(aka Holey Functions, Batman!)

Quite a few students got the hidden message, and they did it faster than I would have expected. Mostly, it went like this:

Student: "Mr. Greene, I got the answer."

(I look at student's paper and see only a string of numbers.)

Me: "What does it say?"

Student: "What do you mean 'say'? You can't read numbers!"

(I look at student *meaningfully*. Single or double arched eyebrow, with a slight off-center forward head-tilt. Admit it - you're doing it right now!)

(Student looks at the puzzle again.) "Oh, wait!" (Student excitedly grabs pencil and gets back to work.)

Anyway, we took a quiz at the end of the class, and they did fine, so I hope we are ready to move into simplification in tomorrow's lesson.

For the warm up, students will review finding vertical asymptotes and end behavior functions, and they will do this when given a graph only, or when given a function. (Go Representational Fluency!)

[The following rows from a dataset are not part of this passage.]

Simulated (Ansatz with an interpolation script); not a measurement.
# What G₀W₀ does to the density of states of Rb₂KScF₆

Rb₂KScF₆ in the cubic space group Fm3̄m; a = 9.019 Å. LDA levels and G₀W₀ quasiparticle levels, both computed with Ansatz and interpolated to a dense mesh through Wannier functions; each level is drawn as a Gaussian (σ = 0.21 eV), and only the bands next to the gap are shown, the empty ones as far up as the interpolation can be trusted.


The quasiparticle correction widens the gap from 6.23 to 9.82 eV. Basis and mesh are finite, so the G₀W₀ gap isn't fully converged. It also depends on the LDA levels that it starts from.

Then, I will have them analyze f(x) = (x^2-x-6)/(x+2). (Sorry, I haven't spent the time to learn LaTex yet...) They will assume there is a vertical asymptote at x = -2, and won't they be surprised when they see the graph on the TI! This will lead in to the discussion of 0/0 and holes in functions, and so forth. We'll do a couple practice problems, where students need to simplify (clearly writing the domain of the simplified form of the function) and graph (clearly indicating any holes). If there is more time left, I have a few practice problems for them to do on their own.

Wish us luck!

A beautiful combinatorics argument

18 hours ago

## 2 comments:

Somewhat offtopic, but Wikibooks has a good LaTeX guide here:

http://en.wikibooks.org/wiki/LaTeX

See also my del.icio.us bookmarks:

http://del.icio.us/robert.talbert/latex

You'll really thank yourself once you learn it. I use it for almost like a word-processor now (which it isn't).

I love that we are on a similar pace. I always love checking in to see what great ideas you are coming up with. Keep up the good work!!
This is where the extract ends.